Thanks, Greg. It's Jon. And this is a question that often comes up as we kind of trend into the bottom of the commodity cycle. But I think we've been really clear on how we think about hedging.

We have said emphatically that the balance sheet is the right way to manage commodity price volatility. We still believe that. We don't believe that a hedge program is the right way to handle commodity price volatility, and it's certainly not the right way to manage the balance sheet. So we'll continue to put the balance sheet in a condition where it can withstand bottom of the cycle pricing.
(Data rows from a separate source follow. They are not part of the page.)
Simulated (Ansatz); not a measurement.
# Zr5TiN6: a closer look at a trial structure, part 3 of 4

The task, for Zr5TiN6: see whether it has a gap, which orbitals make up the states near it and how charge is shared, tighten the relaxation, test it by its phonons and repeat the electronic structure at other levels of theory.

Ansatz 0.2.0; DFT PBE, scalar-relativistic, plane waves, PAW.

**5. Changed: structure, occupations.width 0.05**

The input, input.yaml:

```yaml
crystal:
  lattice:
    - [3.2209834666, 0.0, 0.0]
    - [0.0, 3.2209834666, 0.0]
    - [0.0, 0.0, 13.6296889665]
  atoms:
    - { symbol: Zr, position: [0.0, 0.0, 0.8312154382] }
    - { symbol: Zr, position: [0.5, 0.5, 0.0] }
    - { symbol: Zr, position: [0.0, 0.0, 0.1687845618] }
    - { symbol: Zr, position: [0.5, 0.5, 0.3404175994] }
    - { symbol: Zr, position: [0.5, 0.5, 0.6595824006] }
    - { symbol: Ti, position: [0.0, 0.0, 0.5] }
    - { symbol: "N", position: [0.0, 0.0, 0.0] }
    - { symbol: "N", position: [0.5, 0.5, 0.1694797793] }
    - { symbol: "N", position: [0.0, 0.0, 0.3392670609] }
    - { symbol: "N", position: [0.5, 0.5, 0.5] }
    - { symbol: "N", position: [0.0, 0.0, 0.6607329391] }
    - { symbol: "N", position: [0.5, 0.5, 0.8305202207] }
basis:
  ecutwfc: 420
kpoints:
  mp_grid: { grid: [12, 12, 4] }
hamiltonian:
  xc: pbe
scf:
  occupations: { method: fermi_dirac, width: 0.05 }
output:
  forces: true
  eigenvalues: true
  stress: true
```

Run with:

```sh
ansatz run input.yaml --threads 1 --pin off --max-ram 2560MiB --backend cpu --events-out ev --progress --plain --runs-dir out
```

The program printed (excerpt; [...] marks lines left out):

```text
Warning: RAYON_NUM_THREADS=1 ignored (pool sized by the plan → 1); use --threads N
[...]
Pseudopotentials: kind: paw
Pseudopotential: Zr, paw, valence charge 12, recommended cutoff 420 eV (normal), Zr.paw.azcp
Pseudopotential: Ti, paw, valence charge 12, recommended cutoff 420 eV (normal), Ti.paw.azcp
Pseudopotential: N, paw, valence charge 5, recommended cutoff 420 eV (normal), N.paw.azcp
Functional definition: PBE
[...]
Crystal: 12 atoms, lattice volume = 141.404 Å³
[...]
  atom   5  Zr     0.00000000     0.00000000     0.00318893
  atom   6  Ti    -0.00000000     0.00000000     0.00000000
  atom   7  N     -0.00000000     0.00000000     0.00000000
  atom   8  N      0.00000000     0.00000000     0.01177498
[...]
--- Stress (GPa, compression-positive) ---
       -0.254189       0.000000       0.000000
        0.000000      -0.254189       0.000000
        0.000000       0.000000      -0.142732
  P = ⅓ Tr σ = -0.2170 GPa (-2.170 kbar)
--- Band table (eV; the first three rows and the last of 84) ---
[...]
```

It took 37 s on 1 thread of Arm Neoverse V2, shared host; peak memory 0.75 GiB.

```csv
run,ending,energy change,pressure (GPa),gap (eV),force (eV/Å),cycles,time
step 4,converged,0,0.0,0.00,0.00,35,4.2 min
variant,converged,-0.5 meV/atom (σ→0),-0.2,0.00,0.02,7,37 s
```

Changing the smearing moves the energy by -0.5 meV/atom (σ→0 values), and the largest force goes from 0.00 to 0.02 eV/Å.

And to a large degree, we're probably getting closer and closer to that point. I think we've also said that we don't have a fundamental objection to hedging, but we do recognize that dry bitumen is a very difficult, if not impossible product to hedge perfectly. So that all being said, we do it time step into the market at a limited way. To take some minor positions on WTI and the differential, the WCS-WTI differential, and I would see that continuing through time.

But the reality is the financial model is predicated on a strong balance sheet and the ability to withstand commodity price fluctuations, notwithstanding the fact that we do or will look at doing some of this opportunistically.

Greg Pardy -- RBC Capital Markets -- Analyst

OK. Great. And then maybe just shifting gears. Coming back to your, or I guess, kind of just thinking about your investigation of the DRU.

So there were some pieces that were outstanding there. And I'm just curious where you're at in terms of determining what the price uplift might be on dry bit versus dilbit in the Gulf, conceivably backhauling that into Alberta? And then separate but related is, is if you do go ahead with the DRU, would you contemplate something where you're using third-party funding or what have you?

Keith Chiasson -- Executive Vice-President, Downstream

Thanks, Greg. It's Keith here. We're still in the investigation stages of the DRU. We've talked about trying to get this decision to a point where we could make an FID at the back half of this year.

And I would say we're still on that path. Everything that we've been doing with regards to the research around this project and discussions with the refineries and the rail companies is lining up that we do actually think there is a potential project here. Yes, when we look at it, obviously, removing the condensate in Alberta is very helpful when you consider the amount of condensate we consume. When we look at the valuation of neatbit relative to dilbit, and the fact that heavy barrels have really disappeared from the market down in the U.S.

Gulf Coast and additional light barrels have come into production through shale plays, we do think that certain refineries are seeing or would see kind of that value uplift from that neatbit. And those conversations are progressing, and I would say, they're progressing pretty well. I think the other component that's going to be critical to making this project economic though is around the freight and transport costs, and we are working with our rail partners. Obviously, we built a rail program over the past year and a bit and have good partnerships with those service providers and working with them, because this structurally changes that business model for them and drives to a multiyear, multi-decade-type business model.

So they're very interested in this model, but it would take all those pieces kind of coming together to kind of drive an economic decision. And like I said, we'll be looking at that at the back end of the year. With regards to the backhaul of condensate, that is something that we will evaluate. We don't see it as critical for this decision, really what we're looking for on the FID decision.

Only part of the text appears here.